First, shut up and listen. If you are on the receiving end up of the break-up this is key. This is a rule that applies to both men and women. Really listen to the concerns of your boyfriend/girlfriend without being combative; you will not understand his/her reasons for wanting to leave if you do not put your own feelings aside and listen.
Second, after he/she is done laying out their case as to why you two should go your separate ways address their concerns without prejudice. Again, being combative and/or shifting blame is not the way to go here. Although you may be hurt and upset at the moment let it go and get into damage control mode.
Third, see if there is anything you can do to try and convince him/her to stay and work things out. Often at times you can 'cut a deal' which usually entails changing something about yourself that is the focus point of your partner's decision to end the relationship. Upon saying that though, that if you do cut said deal, you try your best to live up to it or you will have a final break-up, which no amount of crying or concessions, will be able to change.
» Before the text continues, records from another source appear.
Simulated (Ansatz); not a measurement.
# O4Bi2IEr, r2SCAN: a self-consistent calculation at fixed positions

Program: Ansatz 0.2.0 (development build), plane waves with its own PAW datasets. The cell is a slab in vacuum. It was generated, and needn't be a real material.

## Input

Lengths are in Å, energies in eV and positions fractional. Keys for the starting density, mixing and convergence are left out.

Next, be honest with yourself also. Ask yourself, if the relationship is really worth salvaging. Are you 35 and ready for marriage but your partner has made it clear they have no intention of walking down the isle? He/She wants kids but you do not? In cases of break-ups which have long term effects as the root of the break-up, it is not so simple and should be thought out carefully before making any type of concession involving those types of scenarios.
In ending, there maybe nothing you can do to convince him/her to stay with you; accept that
fact, learn from the mistakes, grow stronger and get ready to re-bound.